When my orange-haired, freckle face son Isaac was in fourth grade, he got to be a Kinder-Buddy. This tradition is intended to help the little kids transition to the rules and structure of school. Most people get just one Kinder-Buddy in their lifetime. Ike got three. Two got kicked out of school and the other he only had for a week. I'm not sure how much mentoring took place in that short time!
Now I have a son at West Point and in a way he's got his own Kinder-Buddy. That's because every yearling (also known as a yuk also known as a second year college student) gets a new cadet (soon to be known as a plebe also known as a freshman college student) to take under his/her wing. We're hoping he will have more success than Isaac!
When Nate returned to WP on Sunday, he got to meet his new cadet. Josh (not his real name) and Nate will be spending a fair amount of time together.
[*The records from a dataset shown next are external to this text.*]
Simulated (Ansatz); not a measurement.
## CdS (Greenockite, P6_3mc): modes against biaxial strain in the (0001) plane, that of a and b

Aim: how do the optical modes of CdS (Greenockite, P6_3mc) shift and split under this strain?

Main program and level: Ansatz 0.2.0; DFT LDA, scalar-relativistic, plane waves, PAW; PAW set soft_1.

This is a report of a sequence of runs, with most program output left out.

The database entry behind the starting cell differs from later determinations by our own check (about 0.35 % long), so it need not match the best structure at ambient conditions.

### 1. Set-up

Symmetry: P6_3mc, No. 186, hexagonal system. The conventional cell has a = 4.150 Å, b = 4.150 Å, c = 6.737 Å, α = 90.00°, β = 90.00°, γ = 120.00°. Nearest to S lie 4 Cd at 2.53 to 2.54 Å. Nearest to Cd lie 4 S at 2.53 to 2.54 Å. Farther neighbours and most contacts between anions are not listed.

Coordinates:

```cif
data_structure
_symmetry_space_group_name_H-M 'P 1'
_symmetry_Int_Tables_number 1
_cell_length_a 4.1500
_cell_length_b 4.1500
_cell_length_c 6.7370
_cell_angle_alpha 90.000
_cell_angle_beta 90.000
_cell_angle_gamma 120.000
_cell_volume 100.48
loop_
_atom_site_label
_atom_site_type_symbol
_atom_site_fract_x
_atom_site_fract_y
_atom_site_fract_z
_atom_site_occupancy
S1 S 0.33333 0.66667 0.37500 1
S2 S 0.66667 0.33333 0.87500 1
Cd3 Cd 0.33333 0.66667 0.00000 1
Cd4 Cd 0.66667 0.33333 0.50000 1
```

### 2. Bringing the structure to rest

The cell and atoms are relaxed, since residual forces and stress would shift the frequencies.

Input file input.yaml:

I really like this about West Point; that the importance of strong leadership and mentoring is stressed. This allows my son to hone his skills as a compassionate and knowledgeable leader. Judging from how Nate takes being the oldest son very seriously, I'm sure he will rise to the challenge with Josh.
It's also given me a chance to do my part in the process. On Saturday night my friend Carol posted something on facebook about getting some treats for her yuk to give to his new cadet. It sounded like a great idea but I wasn't sure if my son would want to do that. I have to tread lightly on certain things. It was about 8pm when I asked Nate if I could bake something for his new cadet and was surprised when he said sure. Sometimes my OS isn't too keen on my suggestions and offers for help, but he actually seemed happy when I made the offer.
So after dinner I made my OS's mystery cadet some homemade chocolate chip cookies. Thank goodness for the internet because I didn't have brown sugar and found a recipe which contained all the ingredients I had on hand. They tasted good and I was happy.
When Nate met his new cadet on Sunday (they don't become plebes until A-Day which is August 15), Nate
introduced himself and then gave the guy the cookies. Nate had also picked Josh up some candy and soda and those are treasured and coveted items when you're a new cadet. In the days leading up to A-Day, it's easy for new cadets to feel lower than pond scum.
Aside from going to the bathroom, basically Josh can't go anywhere without Nate. Josh needs books, Nate's got to go with him. Josh is hungry, Nate is with him at every meal. My OS says he feels like he has a child or a pet! HA!
Once you become a full-fledged plebe, it's not a whole lot better. How nice that at the very least, Josh will have a person who treats him with respect and will help him become his best. According to Nate, the guy was gushing with thanks after receiving the snacks. "Corporal, that's awesome! Thanks, Corporal!" (It makes me smile to think of someone calling my baby "Corporal.")
When some people are in leadership positions, they use their authority to abuse and demean those below them. We've all had horrible bosses, terrible teachers; you know those people who were completely inept and woefully in charge. But I know personally that when people take interest in my life, I am definitely more apt to follow their direction and try my best. I'd like to think that I have unknowingly passed on some lessons on how to treat others and inspire. And if I have done that, NONE of the glory goes to me by the way, it's only because of Jesus!
I also liked what I heard about Josh. According to my son, not only did Josh like my cookies but he shared them with his buddies.
Until school starts, Nate's new cadet will tag along wherever Nate goes. This semester, Nate will serve as this young man's encourager, motivator, mentor and if necessary, butt-kicker. My OS is well-suited for this position!